Good ideas, which require a lot of work, and inevitably carry some anxieties and risks, need to be cared for like fragile seedlings. They can be trampled on by the unaware as much as they can wither from neglect. I think it is in human nature to be suspicious of new ideas and to be passively obstructive (if not worse) if we feel nothing has been explained, we have been unable to comment or contribute, in short things have just been imposed on us - even good things!
For these reasons, as well as for practical organisational reasons, it is important that all of those whose goodwill we will need to make the venture a success are consulted as early as possible in the process. There are often tight deadlines, of course, and if the training doesn't happen on the given date then it can't happen because all of that year will then be on Study Leave/in France/sitting exams/performing in a play, etc. But we still consult, and what we can't learn and adapt from feedback this time will be there for next time.
A sensible expectation is that a senior teacher "looking after" the scheme will be present at all or most of the training sessions and will be responsible for co-ordinating its operation in school, including support and supervision for the students. A second person at a management level in the school or college will normally take care of the general management and finance questions, in consultation with The Head or Principal.
Practicalities will involve:
- Staff Briefings - and there may be some staff who will want to have some involvement, active or as participant-observers. Staff can also help to solve familiar problems about the Project's use of rooms, as well as (on rare occasions) discreetly releasing students from class (in practice most activities will be during lunchtime or after classes finish).

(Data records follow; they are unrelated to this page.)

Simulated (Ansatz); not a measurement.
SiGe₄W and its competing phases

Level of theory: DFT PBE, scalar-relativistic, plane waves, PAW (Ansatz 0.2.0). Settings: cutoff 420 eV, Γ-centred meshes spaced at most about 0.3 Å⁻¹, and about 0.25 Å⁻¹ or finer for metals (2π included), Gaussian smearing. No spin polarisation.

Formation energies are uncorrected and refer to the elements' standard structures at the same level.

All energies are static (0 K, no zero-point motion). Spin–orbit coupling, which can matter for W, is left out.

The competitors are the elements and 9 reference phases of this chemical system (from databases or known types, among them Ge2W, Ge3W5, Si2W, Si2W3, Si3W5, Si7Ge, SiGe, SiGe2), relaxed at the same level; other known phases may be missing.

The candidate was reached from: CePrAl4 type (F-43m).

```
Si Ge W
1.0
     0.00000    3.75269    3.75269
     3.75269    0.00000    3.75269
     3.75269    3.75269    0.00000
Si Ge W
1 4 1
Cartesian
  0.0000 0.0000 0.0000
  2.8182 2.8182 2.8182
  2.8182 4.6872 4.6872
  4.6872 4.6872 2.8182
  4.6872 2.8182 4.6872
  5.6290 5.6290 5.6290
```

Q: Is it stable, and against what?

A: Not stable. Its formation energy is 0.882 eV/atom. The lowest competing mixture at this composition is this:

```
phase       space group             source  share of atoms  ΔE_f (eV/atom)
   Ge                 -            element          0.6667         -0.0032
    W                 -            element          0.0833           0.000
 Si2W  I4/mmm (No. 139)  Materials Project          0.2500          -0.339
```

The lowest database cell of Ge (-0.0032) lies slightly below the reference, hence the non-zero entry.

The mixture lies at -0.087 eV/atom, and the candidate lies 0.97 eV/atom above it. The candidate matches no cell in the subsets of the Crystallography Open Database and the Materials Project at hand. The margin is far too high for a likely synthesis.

- Governors including Parent-Governors. Peer Support can be an agenda item for discussion.
- Professionals in regular contact with the school/college, e.g. the Educational Psychologist, School Nurse, Education Welfare Officer, Special Needs Support Service, should be kept aware of the project and possibly invited to contribute within their area of expertise.
- Parents/Carers of students under 16 participating in the scheme should have a letter that briefly explains its purposes and any practical implications, such as dates when they will be in school for training later than usual. Equally parents of students in those years which may be offered the service should receive information.